I have a set of points I want to fit a curve to. The curve must be monotonic (never decreasing in value) i.e. the curve can only go upward or stay flat.
I originally had been polyfitting my results and this had been working great until I found a particular dataset. The polyfit for data in this dataset was non-monotonic.
I did some research and found a possible solution in this post:
Use lsqlin. Constrain the first derivative to be non-negative at both
ends of the domain of interest.
I'm coming from a programming rather than math background so this is a little beyond me. I don't know how to constrain the first derivative to be non-negative as he said. Also, I think in my case I need a curve so I should use lsqcurvefit but I don't know how to constrain it to produce monotonic curves.
Further research turned up this post recommending lsqcurvefit but I can't figure out how to use the important part:
Try this non-linear function F(x) also. You use it together with
lsqcurvefit but it require a start guess on the parameters. But it is
a nice analytic expression to give as a semi-empirical formula in a
paper or a report.
%Monotone function F(x), with c0,c1,c2,c3 varitional constants F(x)=
c3 + exp(c0 - c1^2/(4*c2))sqrt(pi)...
Erfi((c1 + 2*c2*x)/(2*sqrt(c2))))/(2*sqrt(c2))

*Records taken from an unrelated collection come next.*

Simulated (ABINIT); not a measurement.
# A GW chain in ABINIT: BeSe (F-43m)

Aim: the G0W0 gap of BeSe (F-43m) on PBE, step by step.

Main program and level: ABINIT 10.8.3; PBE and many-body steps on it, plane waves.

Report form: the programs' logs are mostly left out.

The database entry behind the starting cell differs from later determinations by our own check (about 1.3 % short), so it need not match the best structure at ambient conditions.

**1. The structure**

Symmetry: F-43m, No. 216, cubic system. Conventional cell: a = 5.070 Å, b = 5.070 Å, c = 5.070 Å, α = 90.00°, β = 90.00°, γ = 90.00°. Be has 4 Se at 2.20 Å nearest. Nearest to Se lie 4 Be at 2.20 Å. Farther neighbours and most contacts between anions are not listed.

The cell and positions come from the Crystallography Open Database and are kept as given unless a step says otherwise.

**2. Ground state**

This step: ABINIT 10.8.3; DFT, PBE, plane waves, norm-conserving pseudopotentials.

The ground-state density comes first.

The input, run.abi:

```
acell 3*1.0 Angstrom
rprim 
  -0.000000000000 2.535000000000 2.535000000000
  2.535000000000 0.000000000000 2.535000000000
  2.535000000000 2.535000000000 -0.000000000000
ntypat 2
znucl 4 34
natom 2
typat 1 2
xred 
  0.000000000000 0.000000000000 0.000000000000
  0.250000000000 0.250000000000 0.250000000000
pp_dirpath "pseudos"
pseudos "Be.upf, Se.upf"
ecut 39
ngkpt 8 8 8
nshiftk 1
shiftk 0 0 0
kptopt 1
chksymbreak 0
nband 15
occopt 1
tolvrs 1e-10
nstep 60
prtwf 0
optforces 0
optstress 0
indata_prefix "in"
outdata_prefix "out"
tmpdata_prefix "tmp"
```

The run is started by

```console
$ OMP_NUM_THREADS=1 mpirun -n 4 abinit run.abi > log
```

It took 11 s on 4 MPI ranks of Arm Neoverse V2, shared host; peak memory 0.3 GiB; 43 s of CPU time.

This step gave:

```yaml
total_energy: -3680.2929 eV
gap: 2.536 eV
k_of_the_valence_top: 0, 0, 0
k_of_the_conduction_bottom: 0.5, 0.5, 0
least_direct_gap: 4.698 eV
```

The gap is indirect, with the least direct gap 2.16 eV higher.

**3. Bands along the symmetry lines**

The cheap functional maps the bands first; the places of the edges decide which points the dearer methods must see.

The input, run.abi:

%Erfi(x)=erf(i*x) (look mathematica) but the function %looks much like
x^3 %derivative f(x), probability density f(x)>=0
f(x)=dF/dx=exp(c0+c1*x+c2*x.^2)
I must have a monotonic curve but I'm not sure how to do it, even with all of this information. Would a random number be enough for a "start guess". Is lsqcurvefit best? How can I use it to produce a best fitting monotonic curve?
Thanks
Here is a simple solution using lsqlin. The derivative constrain is enforced in each data point, this could be easily modified if needed.
Two coefficient matrices are needed, one (C) for least square error calculation and one (A) for derivatives in the data points.
% Following lsqlin's notations
%--------------------------------------------------------------------------
% PRE-PROCESSING
%--------------------------------------------------------------------------
% for reproducibility
rng(125)
degree = 3;
n_data = 10;
% dummy data
x = rand(n_data,1);
d = rand(n_data,1) + linspace(0,1,n_data).';
% limit on derivative - in each data point
b = zeros(n_data,1);
% coefficient matrix
C = nan(n_data, degree+1);
% derivative coefficient matrix
A = nan(n_data, degree);
% loop over polynomial terms
for ii = 1:degree+1
C(:,ii) = x.^(ii-1);
A(:,ii) = (ii-1)*x.^(ii-2);
end
%--------------------------------------------------------------------------
% FIT - LSQ
%--------------------------------------------------------------------------
% Unconstrained
% p1 = pinv(C)*y
p1 = fliplr((C\d).')
p2 = polyfit(x,d,degree)
% Constrained
p3 = fliplr(lsqlin(C,d,-A,b).')
%--------------------------------------------------------------------------
% PLOT
%--------------------------------------------------------------------------
xx = linspace(0,1,100);
plot(x, d, 'x')
hold on
plot(xx, polyval(p1, xx))
plot(xx, polyval(p2, xx),'--')
plot(xx, polyval(p3, xx))
legend('data', 'lsq-pseudo-inv', 'lsq-polyfit', 'lsq-constrained', 'Location', 'southoutside')
xlabel('X')
ylabel('Y')
For the specified input the fitted curves:
Actually this code is more general than what you requested, since the degree of polynomial can be changed as well.
EDIT: enforce derivative constrain in additional points
The issue pointed out in the comments is due to that the derivative checks are enforced only in the data points. Between those no checks are performed. Below is a solution to alleviate this problem. The idea: convert the problem to an unconstrained optimization by using a penalty term.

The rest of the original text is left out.